Dáil debates

Thursday, 5 March 2009

 

Strategic Development Zones.

5:00 pm

Photo of Tommy BroughanTommy Broughan (Dublin North East, Labour)

Early last Saturday I flew across the Dublin north fringe region, returning from Galway with Aer Arann. From the air, the starkness of the construction closedown in the area is immediately visible. Large cleared areas of fields are marked out with roads and boundary fences but all activity has ceased effectively since early last autumn.

Vital public transport, shopping, health, security and community services remain to be provided for the major districts of the north fringe, such as The Coast, Stapolin, Clongriffin, Beaupark and Belmayne. The long promised new DART station for Baldoyle-Clongriffin has not been delivered and new residents now hope the latest target date of October 2009 will prove to be accurate. In the south of Belmayne, construction seems to have stopped completely over a vast area of apartments. From Clare Hall Avenue, the vast new estate looks uncared for and unfinished.

In the same district four months ago, local residents received the shocking news that the proposed new town square at Belmayne-Clare Hall was not going to proceed as planned. The key Belmayne developers, Stanley Holdings, pulled out of the purchase and development of the 9.3 hectare town square site, agreed under a section 183 agreement with Dublin City Council in August 2006. The Belmayne town square was to be a centrepiece of the north fringe development, linked by a new long urban boulevard to Clongriffin and Stapolin town centre in the east.

The astonishing debacle of the Belmayne town centre is typical of the poor planning and management of the new north fringe by Dublin City Council and Fingal County Council. More than seven years ago, I proposed the local informal stakeholders' body, the North Fringe Forum, which tries to invigilate the vast new north fringe development. The forum is concerned with a development of potentially 25,000 to 30,000 housing units and ancillary commercial development which is easily the largest such development in the history of the State.

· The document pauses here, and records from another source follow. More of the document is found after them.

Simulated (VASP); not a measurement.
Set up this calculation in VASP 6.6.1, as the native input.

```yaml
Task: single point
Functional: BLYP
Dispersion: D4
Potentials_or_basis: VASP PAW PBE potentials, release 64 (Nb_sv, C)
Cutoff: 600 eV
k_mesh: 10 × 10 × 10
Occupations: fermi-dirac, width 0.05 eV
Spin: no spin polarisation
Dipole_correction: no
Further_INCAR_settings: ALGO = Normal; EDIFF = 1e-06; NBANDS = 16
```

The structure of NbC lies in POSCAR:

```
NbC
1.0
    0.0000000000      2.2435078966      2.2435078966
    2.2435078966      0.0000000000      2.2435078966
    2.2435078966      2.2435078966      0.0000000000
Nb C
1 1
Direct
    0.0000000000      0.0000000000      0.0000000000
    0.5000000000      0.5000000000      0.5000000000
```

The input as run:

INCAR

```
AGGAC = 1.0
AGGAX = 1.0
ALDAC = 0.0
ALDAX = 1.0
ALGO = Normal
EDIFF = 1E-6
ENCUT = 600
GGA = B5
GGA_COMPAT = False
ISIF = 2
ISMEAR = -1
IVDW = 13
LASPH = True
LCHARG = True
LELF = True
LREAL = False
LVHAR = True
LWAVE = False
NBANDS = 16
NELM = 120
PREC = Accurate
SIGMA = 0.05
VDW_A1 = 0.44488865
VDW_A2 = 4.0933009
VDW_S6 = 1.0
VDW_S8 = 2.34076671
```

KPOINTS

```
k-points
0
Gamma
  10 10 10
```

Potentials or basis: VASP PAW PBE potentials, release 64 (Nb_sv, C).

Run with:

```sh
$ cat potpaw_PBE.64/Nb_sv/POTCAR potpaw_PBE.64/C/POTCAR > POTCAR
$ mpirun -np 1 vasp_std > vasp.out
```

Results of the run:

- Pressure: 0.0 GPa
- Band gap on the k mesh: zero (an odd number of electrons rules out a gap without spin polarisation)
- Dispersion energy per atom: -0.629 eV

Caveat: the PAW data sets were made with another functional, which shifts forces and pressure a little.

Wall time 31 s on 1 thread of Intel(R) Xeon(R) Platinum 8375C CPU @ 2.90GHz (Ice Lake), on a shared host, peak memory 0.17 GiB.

However, unlike much smaller areas like Adamstown, Mansfield and Balgaddy, the north fringe is not a strategic development zone. I call on the Minister for the Environment, Heritage and Local Government, Deputy John Gormley, to give the north fringe strategic development zone status without further delay. Only by placing the north fringe on a statutory SDZ basis and insisting that the Dublin City and Fingal county managers establish a clear five to seven-year scoping and planning timetable can the urgent needs of existing new residents be met and a full sustainable development plan activated for this crucially important new urban quarter of Dublin City and Fingal County.

The Commercial Court in Clonskeagh is currently hearing an action by Menolly Homes, Mansfield Developments and associated companies against three companies in the Lagan Group, including Irish Asphalt, the owners of the Bay Lane quarry in Blanchardstown, Dublin 15. The matter is now sub judice and the judgment will have immense consequences for the young constituents I represent in several areas of the north fringe. The issue at stake relates to allegations of serious pyrite contamination of infill used in housing construction in Clongriffin, The Coast, Drynam Hall, and in several other areas of north and west Dublin and east Leinster.

I am disappointed the Minister, Deputy Gormley, is not present, although I acknowledge the good attributes of the Minister of State, Deputy Moloney. For almost two years I have pleaded with the Minister to establish a task force on pyrite contamination of buildings erected during the Celtic tiger period, similar to action taken by the government of Québec province in Canada. I have asked him perhaps 20 times in this House to close Bay Lane quarry immediately and to carry out a full traceability audit of the two million tonnes of infill material taken from it. We have traced only 5% of it. I have asked him repeatedly to invigilate all the other quarries in Leinster for possible pyrite contamination. Why has the Minister and Leader of the Green Party stood helplessly on the sidelines while young householders, whose homes are literally coming apart, are left to fend for themselves? During this time companies such as Killoe Developments refused to take calls for months on end.

Surely this is another great betrayal by the Green Party and a dereliction of duty by the Minister for the Environment, Heritage and Local Government. It is now abundantly clear that the building regulations were greatly, and deliberately, weakened by this 12-year-old Government. We have a so-called self-regulatory system. In autumn 2007, the Minister, Deputy Gormley, tried to close the stable door when the horse was clearly gone, with his letter to local authorities on regulatory responsibility. The key responsibility is now his alone. I appeal to him, for the umpteenth time, to establish an SDZ for the north fringe and a task force on pyrites.